Search code examples
dockerapache-flinkamazon-ecs

Flink resume from externalised checkpoint question


I am using Flink running inside ECS installed from docker-flink. I have enabled externalized checkpoint to AWS S3 via state.checkpoints.dir to S3 in flink-conf.yaml.

Now according to Flink documentation here if we want resume from a checkpoint in case of failure we have to say bin/flink run -s :checkpointMetaDataPath [:runArgs] but I use FLINK_HOME/bin standalone-job.sh start-foreground. So I am not able to figure out how my Flink job would resume from externalized checkpoint in case of failure.

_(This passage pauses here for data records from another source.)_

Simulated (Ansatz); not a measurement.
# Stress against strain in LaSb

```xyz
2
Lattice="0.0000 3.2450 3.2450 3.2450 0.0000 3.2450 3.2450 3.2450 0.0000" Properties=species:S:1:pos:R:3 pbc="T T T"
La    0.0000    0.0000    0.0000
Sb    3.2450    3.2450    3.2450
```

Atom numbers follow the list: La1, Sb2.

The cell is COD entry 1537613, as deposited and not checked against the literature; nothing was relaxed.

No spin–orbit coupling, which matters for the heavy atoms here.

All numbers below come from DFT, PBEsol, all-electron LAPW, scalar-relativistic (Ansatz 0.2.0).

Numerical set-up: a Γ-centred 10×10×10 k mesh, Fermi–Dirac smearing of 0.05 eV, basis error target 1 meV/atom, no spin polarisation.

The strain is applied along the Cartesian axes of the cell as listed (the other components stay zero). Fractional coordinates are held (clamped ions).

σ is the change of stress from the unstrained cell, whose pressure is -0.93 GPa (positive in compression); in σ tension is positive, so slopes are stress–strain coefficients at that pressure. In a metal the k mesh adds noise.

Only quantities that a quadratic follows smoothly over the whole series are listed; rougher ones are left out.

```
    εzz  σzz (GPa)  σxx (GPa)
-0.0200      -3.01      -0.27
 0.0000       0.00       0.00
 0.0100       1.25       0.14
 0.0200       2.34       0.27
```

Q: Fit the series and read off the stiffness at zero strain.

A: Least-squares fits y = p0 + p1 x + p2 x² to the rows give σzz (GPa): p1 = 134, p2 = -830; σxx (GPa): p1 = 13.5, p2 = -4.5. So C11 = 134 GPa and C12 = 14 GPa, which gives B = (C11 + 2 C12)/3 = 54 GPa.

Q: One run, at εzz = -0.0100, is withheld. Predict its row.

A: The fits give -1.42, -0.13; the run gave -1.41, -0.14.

Do we really need to have some config option option of resuming from checkpoint? Can't JM as part of restart strategy automatically read last offsets from state store? I am new to Flink.


Solution

  • The referred Dockerfile alone won't start a Flink job. It will only start a Flink session cluster which is able to execute Flink jobs. The next step is to use bin/flink run to submit a job. Once you have a job, which has enabled checkpointing via StreamExecutionEnvironment.enableCheckpointing, submitted and running it will create checkpoints to the configured location.

    If you have retaining of checkpoints enabled, then you can cancel the job and resume it from a checkpoint via bin/flink run -s ....

    Job cluster

    In case that you are running a per job cluster where the image already contains the user code jars, then you can resume from a savepoint by starting the image with --fromSavepoint <SAVEPOINT_PATH> as a command line argument. Note that <SAVEPOINT_PATH> needs to be accessible from container running the job manager.

    Update

    In order to resume from a checkpoint when using standalone-job.sh you have to call

    FLINK_HOME/bin/standalone-job.sh start-foreground --fromSavepoint <SAVEPOINT/CHECKPOINT_PATH>